(Editor’s note: I had a chance to interview Ms. Carlson about her op-ed and her book, check out the interview here.)
An interesting op-ed in the Los Angeles Times argued that men around the country carry firearms to address “social insecurities far beyond crime.”
In other words, your reason for carrying a firearm is not rooted in practical self-defense, rather you carry because you’re compensating for your inability to bring home the bacon on a consistent basis.
Jennifer Carlson, the author of the article, wrote, “As men doubt their ability to provide, their desire to protect becomes all the more important. They see carrying a gun as a masculine duty and the gun itself as a vehicle for a hardened kind of care-work — caring for others by shielding them from danger, with the threat of lethal force.”
Carlson goes on to say, “In Michigan and other places hit hard by the economic downturn, men’s guns can address social insecurities far beyond crime.”
“The gun rights platform is not just about guns,” she continues. “It’s also about a crisis of confidence in the American dream. And this is one reason gun control efforts ignite such intense backlashes: Restrictions are received as a personal affront to men who find in guns a sense of duty, relevance and even dignity.”
From my vantage point, I can’t help but to feel that she’s reading too much into why folks carry. It’s really straightforward. People carry because (a) it’s a Constitutional right backed by the natural right of self-defense, (b) when seconds count, the police are minutes away, and (c) at the end of the day, one is responsible for one’s own safety; not the government.
I don’t think one’s personal economics play that large of a factor. Put another way, whether one is doing well financially or one is struggling financially, the desire to carry is still there because, let’s face it, serial rapists, mass murderers and thugs don’t discriminate between those living the American dream and those struggling to make ends meet.
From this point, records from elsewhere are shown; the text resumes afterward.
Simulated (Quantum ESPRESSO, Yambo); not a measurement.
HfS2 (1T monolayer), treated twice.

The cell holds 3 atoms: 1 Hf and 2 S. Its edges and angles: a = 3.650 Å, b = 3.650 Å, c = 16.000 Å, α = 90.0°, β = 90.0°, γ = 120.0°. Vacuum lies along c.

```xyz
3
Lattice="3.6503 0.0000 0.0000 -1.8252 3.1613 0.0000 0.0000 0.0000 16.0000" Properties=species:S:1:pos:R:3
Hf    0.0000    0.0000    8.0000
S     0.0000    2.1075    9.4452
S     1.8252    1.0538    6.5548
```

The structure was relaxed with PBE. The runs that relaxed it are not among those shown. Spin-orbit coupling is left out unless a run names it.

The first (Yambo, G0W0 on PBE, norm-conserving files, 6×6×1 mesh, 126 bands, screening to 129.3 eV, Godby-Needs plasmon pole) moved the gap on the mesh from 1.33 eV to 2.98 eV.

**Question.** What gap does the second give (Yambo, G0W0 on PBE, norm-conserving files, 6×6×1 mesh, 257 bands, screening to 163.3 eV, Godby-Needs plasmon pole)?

Now, that’s not to say that we are paranoid of the criminal element, as some anti-gunners contend, on the contrary, it’s recognizing that regardless of how low the probability of an encounter is we’d rather be prepared to deal with a threat then to put our lives, the lives of our children, spouses, etc. in the hands of evildoers.
Those who carry concealed have a mindset that is not unlike those who learn CPR and other lifesaving techniques. That is we all believe in being prepared and we train and practice each discipline on the off chance that we’ll need them — not because we’re hyper-afraid of the dangers that this world presents.